In June of 1930, Edith married Otho Wordell, also from Little Compton. The couple met through Otho’s younger siblings. After they married, Otho moved to the Pierce family home. Otho was a carpenter employed by the Department of the Navy in Jamestown and Newport throughout his career. As the country was in the middle of the Great Depression, and new regulations prohibited married women from working, Edith resigned her teaching position and was soon employed part-time as a second assistant in the Brownell Library. Edith’s teaching career would not end with her resignation, as she was often called on to teach at the Wilbur and McMahon schools, where she was a fixture for the next 30 years.
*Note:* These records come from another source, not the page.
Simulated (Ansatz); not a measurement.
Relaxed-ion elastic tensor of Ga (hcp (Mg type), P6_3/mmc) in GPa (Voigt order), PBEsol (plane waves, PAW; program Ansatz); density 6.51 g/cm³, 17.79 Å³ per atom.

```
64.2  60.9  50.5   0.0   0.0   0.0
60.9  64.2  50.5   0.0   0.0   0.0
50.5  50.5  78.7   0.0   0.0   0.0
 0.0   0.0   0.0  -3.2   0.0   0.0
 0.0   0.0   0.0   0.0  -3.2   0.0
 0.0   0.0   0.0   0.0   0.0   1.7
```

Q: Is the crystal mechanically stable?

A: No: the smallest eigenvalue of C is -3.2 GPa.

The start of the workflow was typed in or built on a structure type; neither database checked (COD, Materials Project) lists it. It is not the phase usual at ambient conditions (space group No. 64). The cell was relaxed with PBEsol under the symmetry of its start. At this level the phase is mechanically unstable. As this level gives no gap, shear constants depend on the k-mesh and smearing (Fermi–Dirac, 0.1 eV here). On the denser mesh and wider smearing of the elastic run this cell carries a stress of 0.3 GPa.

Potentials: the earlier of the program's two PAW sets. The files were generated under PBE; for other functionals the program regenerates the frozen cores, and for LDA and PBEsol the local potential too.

Edith gave birth in 1933 to their first son, Robert, and two years later, Roger was born. Edith was a very attentive and disciplined young mother. She read often to her young sons and taught them to read by the time they entered school, instilling an academic work-ethic in their earliest years. Much like her own childhood, they had ample space to roam and learned to share her love of nature. Eventually, she added a Shetland pony and a Morgan mare to the farm, so they could learn to ride as well.
Edith and Otho truly enjoyed their many friends in Little Compton, frequenting the Fo’c’s’le, Ray’s, and The Grange to socialize. Edith was an avid bowler, and she and Otho were part of the Mixed Doubles league in town. Edith and Otho did some traveling, but Little Compton was Edith’s favorite place. While she was not fond of cities, she would often reflect on a trip in 1939, to the World’s Fair in New York City, with friends, Ida and Fred Smith, as memorable.
During World War II, Edith volunteered as a ‘spotter’. Her son Roger remembers accompanying her to the Big Hill on Peckham Road, to track and report on plane activity. In 1945, the Wordell’s welcomed a third son, Russell. The Wordell home was central to the lives of their sons and their neighbors on Maple Avenue. In the biography of his mother, Virginia Rogers, for this project, Gardner Rogers reflects on growing up on Maple Avenue and the impact of the ‘Ladies of Maple Avenue’ on his childhood. Ever the gracious host, Edith was always prepared to welcome a visitor. As johnnycakes were the daily bread of Edith’s kitchen, there was always a heaping plate, warmed and ready to serve with a dollop of thick cream. Edith loved to host parties; from children’s Halloween and Christmas parties to larger themed gatherings of neighbors and friends. Edith was also a games enthusiast, and croquet was a favorite summertime activity. She was a spirited player and was known to send an opponent’s ball flying out of bounds, if it suited her game, or whim.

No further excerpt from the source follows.